'Come quick! The office ficus tree is turning yellow'
Chicago — Office workers call them everything from ''flower girls'' to ''shrubbery women.'' In fact, the dozens of young women who fan out across Chicago every morning with their giant watering cans, pruners, and feather dusters in tow are plant tenders. They are part of a burgeoning business that has been holding its own in spite of the recession.
As service technicians of Tropical Plant Rentals Inc., the nation's largest plant rental company, based in Prarie View, Ill., their job is to make a daily check of the hundreds of plants under their charge in banks, hotel lobbies, offices, and shopping malls. The plants in the towering Sears Building alone keep eight workers busy five days a week.
With the tending, which ranges from feeding to cleaning (''the dust film on leaves can cut the light by 50 percent,'' insists assistant manager Art Klecha), goes a guarantee to replace any plants on the wane. ''We like to have them last at least a year, but occasionally we lose one,'' notes Richard Manek, Tropical's downtown service manager. It is partly that added security which prods more companies to rent plants and contract out the care, rather than buy and rely on in-house green thumbs.
But, despite the planned detachment, a few office workers have become hopelessly partial to the foliage in their midst, regardless of how seedy its state. One advertising executive was furious when he realized his favorite dracaena marginatam (Tropical workers use botanical terms, abbreviating only occasionally as in ''Benny'' for a ficus benjamin tree) had been replaced without his knowledge and demanded its return. Plant caretakers scurried to the company's downtown warehouse where both replacement and used plants are stocked. They managed to retrieve it, and the executive is happy once again.
Tropical's technicians, who often have plants of their own at home and are frequently asked for advice, are sometimes as partial to their assigned plants as those who work next to the greenery. Katie Arnold, who tends 1,200 plants at the IBM Building here, recalls the day recently when she noticed a ''Benny'' missing from its usual spot on the 39th floor. When employees conceded it had been moved down to the 25th floor and wondered how she could possibly notice such a detail, she told them exactly how it was.

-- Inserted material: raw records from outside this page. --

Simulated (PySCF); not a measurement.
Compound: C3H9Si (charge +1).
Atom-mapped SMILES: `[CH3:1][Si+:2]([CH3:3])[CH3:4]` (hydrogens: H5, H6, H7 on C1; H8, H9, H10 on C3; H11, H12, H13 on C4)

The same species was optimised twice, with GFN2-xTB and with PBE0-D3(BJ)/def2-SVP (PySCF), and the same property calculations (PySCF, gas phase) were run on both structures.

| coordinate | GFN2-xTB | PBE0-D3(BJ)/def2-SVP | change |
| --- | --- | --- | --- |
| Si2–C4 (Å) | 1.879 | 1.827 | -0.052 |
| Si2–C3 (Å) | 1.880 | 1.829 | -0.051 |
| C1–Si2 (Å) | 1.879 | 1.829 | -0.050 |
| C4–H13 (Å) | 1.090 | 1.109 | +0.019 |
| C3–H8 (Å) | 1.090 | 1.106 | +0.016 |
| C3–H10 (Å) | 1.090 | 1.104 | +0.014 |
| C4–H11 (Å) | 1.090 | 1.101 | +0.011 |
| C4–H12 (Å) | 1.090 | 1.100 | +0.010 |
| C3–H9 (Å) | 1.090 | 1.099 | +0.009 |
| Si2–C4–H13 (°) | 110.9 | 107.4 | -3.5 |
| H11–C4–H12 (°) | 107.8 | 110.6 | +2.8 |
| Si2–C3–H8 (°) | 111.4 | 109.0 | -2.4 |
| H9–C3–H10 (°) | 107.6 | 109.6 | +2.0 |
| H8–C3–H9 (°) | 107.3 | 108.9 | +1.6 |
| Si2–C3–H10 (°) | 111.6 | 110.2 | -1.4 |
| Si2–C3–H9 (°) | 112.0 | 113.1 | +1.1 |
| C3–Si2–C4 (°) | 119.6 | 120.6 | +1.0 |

''All these plants are like my children - they're my babies - I know exactly which ones are on which floor,'' she explained. The tree stayed on the 25th. ''It was I who had to make the adjustment,'' she said.
As the plant tenders tell it, many office workers worry about the plants despite the daily care given by the outside service. Many telephone in a report whenever a plant is not looking its best.
''A lot of people panic when they see one yellow leaf,'' notes Shena Hillard, an assistant superviser for the company and a recent horticulture graduate from Purdue University. The cause of the yellowing, she says, could be anything from too much to too little water or being too close to a heater.
''You get a lot of people trying to help you, like giving the plant extra water - there's a lot of public-relations work in this business,'' Mr. Marek says.
Plant varieties are assigned according to the light and scale of their surroundings. If light is strictly limited, as in many downtown Chicago buildings, a plant from the dracaenam family or sansevieriam may be recommended. Marek says most green plants need more water in the winter when heat is on than in the summer but that the biggest adjustment - sometimes marked by leaf shedding - comes not with the change of seasons but with the shift from nursery nurturing to office life. Many of the plants are grown in the company's south Florida nurseries and are shipped north in temperature-controlled trucks.
''What I like about this job is the fact that you're constantly learning new things - you never get bored - and the exercise is terrific,'' says Susan Kramarik who tends a North Chicago route that includes several apartments. In one of her accounts - an apartment atrium now full of poinsettias - toads (and maybe lizards as well) are to be added as insect control. ''I'm really looking forward to that,'' she says.